For piezoelectric nanobeams, the Young-Laplace model proposed by Yan and Jiang^[34] is used as the benchmark. As only a few piezoelectric materials' surface constants are available in the literature, we choose PZT-5H for calculation, with the surface elastic constant c₁₁^s of 7.56 N/m and the surface piezoelectric constant e₃₁^s of -3× 10^-8 C/m. According to the approximation^{[16, 41]}, the residual surface stress σ₀ is set to the order of 0.1 N/m—1 N/m. The bulk material constants of PZT-5H^[34] are taken as c₁₁=126 GPa, e₃₁=-6.5 C/m², κ₃₃ =1.3 × 10^-8 C/(V·m), and the mass density ρ=7 500 kg/m³. The geometric size of the nanobeam is given as L=20h and b=2h.

In terms of the doubly-clamped beam, the difference of the governing equations between our proposed model and the Young-Laplace model of Yan and Jiang^[34] is (EI)^*. Because our proposed model uses the geometric nonlinear strain and considers the surface area change, there may be some differences in the deflection and vibrational frequency predicted by these two models. However, when σ₀=0, the governing equations of our proposed model and Young-Laplace model^[34] are the same. Figure 4 shows the normalized deflection w₁/w₀ of the doubly-clamped beam with σ₀ taking different values, where w₀ is the deflection of the doubly-clamped beam without the surface effect. The results in Fig. 4 reflect that the deflection predicted by our proposed model is very close to that predicted by the Young-Laplace model^[34]. Only when σ₀ =-1 and h < 50 nm, the deflection predicted by our proposed model is a little larger than that predicted by the Young-Laplace model^[34]. Compared with the beam deflection obtained by the case of σ₀=0, it is obvious that the residual surface stress σ₀ has great effects on the deflection of the doubly-clamped beam. Surface effects are mainly induced by the residual surface stress.

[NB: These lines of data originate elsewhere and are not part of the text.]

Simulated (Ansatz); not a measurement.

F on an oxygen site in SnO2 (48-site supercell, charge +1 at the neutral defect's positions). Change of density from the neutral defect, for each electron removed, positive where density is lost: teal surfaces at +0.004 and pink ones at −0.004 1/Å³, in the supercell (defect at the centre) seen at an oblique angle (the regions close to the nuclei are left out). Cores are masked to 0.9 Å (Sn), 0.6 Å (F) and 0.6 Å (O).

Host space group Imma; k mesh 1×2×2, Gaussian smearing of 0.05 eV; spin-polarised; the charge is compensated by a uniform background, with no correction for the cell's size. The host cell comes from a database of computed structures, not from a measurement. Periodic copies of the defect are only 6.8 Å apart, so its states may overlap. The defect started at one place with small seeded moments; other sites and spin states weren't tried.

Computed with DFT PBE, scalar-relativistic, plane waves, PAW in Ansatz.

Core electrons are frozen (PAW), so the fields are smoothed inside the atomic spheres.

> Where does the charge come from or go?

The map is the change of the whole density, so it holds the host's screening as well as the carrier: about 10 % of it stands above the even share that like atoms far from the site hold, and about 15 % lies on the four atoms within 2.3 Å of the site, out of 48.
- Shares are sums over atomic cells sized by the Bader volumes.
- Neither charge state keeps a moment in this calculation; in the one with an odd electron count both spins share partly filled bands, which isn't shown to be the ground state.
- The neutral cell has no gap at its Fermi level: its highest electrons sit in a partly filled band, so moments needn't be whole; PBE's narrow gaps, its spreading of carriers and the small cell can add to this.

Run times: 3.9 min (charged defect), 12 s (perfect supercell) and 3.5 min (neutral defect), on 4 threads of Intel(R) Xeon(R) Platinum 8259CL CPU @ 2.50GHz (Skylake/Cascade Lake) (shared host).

Figure 5 shows the normalized first-order resonant frequency ω₁/ω₀ of the doubly-clamped beam as a function of the beam thickness under the condition of the residual surface stress σ₀ taking different values, where . Because the surface area change is considered in our proposed model, the resonant frequency predicted by the present model is slightly larger than that predicted by the Young-Laplace model in Ref. [34] when σ₀ is positive. The result is opposite, when σ₀ is negative. Meanwhile, when σ₀=0, there is no initial surface stress for the doubly-clamped beam. The first-order resonant frequencies predicted by the present model and the Young-Laplace model in Ref. [34] are the same. By comparing the resonant frequencies of doubly-clamped beams with and without initial surface stress in Fig. 5, the residual surface stress σ₀ can also greatly affect the resonant frequency. The smaller the scale of the doubly-clamped beam is, the greater the effect of σ₀ on the resonant frequency is.

The major difference between the Young-Laplace models for the piezoelectric material and our proposed model is the governing equation for the cantilever beam. For our proposed model, the governing equation of the cantilever beam does not have the term of , i.e., P^* =0, because of the effect of the boundary condition or the surface-induced initial strain and electric field. In other words, under the influence of surface stresses, the free end of the cantilever beam leads to the existence of surface-induced fields in the bulk beam. Then, the surface-induced strain and electric field can counteract the effect of the vertical loading due to the surface stress, i.e., . This is consistent with the analysis in Ref. [22].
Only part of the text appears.